You two have been committing fornication, not marriage. You even admit it when you called it "premarital sex." There are two possible solutions to your sin. Since sex is allowed in marriage (Hebrews 13:4), you can marry her as you claimed you were planning to do anyway. "But if they cannot exercise self-control, let them marry. For it is better to marry than to burn with passion" (I Corinthians 7:9). Such would not erase the fact that you sinned prior to your marriage, but it does stop future sin. If you do not want to marry or cannot get married immediately, then you need to stop the sex. If you are living together, you need to move out. You cannot repent of a sin that you are continuing to do. Repenting means changing your attitude about a sin -- accepting the fact that it is a sin -- and changing your behavior so you are no longer committing the sin.

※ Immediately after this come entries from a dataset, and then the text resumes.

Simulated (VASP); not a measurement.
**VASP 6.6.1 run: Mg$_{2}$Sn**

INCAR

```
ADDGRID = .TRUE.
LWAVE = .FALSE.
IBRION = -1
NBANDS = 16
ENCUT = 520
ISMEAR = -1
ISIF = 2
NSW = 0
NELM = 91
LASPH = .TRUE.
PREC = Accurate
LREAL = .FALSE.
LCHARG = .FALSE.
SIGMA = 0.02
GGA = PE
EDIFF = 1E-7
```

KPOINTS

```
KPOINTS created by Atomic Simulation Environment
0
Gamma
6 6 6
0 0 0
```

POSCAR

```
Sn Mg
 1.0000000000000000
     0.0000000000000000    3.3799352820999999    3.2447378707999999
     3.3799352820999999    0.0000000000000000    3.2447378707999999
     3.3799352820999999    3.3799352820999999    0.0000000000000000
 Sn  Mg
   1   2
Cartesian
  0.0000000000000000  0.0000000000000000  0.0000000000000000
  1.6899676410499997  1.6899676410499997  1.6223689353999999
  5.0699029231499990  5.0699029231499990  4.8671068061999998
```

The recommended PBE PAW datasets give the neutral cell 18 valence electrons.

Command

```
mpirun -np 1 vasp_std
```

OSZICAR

Becoming a Christian does not make you immune to sin. "If we say that we have no sin, we deceive ourselves, and the truth is not in us" (I John 1:8). I'm disappointed that it took three years before someone explained to you that unmarried sex is a sin. Like any other sin, claiming to be a Christian and living in a sin is not compatible. "Do you not know that the unrighteous will not inherit the kingdom of God? Do not be deceived. Neither fornicators, nor idolaters, nor adulterers, nor homosexuals, nor sodomites, nor thieves, nor covetous, nor drunkards, nor revilers, nor extortioners will inherit the kingdom of God" (I Corinthians 6:9-10). For the last three years, though you were calling yourself a Christian, you weren't living like one, and you would not have made it to heaven in that state.

God's solution to when a Christian sins is for the Christian to admit that he was wrong. "If we confess our sins, He is faithful and just to forgive us our sins and to cleanse us from all unrighteousness" (I John 1:9). That is all it takes. "My little children, these things I write to you, so that you may not sin. And if anyone sins, we have an Advocate with the Father, Jesus Christ the righteous" (I John 2:1). God also tells us that if you feel too unworthy to talk to God, or if you are concerned about overcoming sin, you can also enlist the aid of a faithful brother. "Confess your trespasses to one another, and pray for one another, that you may be healed. The effective, fervent prayer of a righteous man avails much" (James 5:16).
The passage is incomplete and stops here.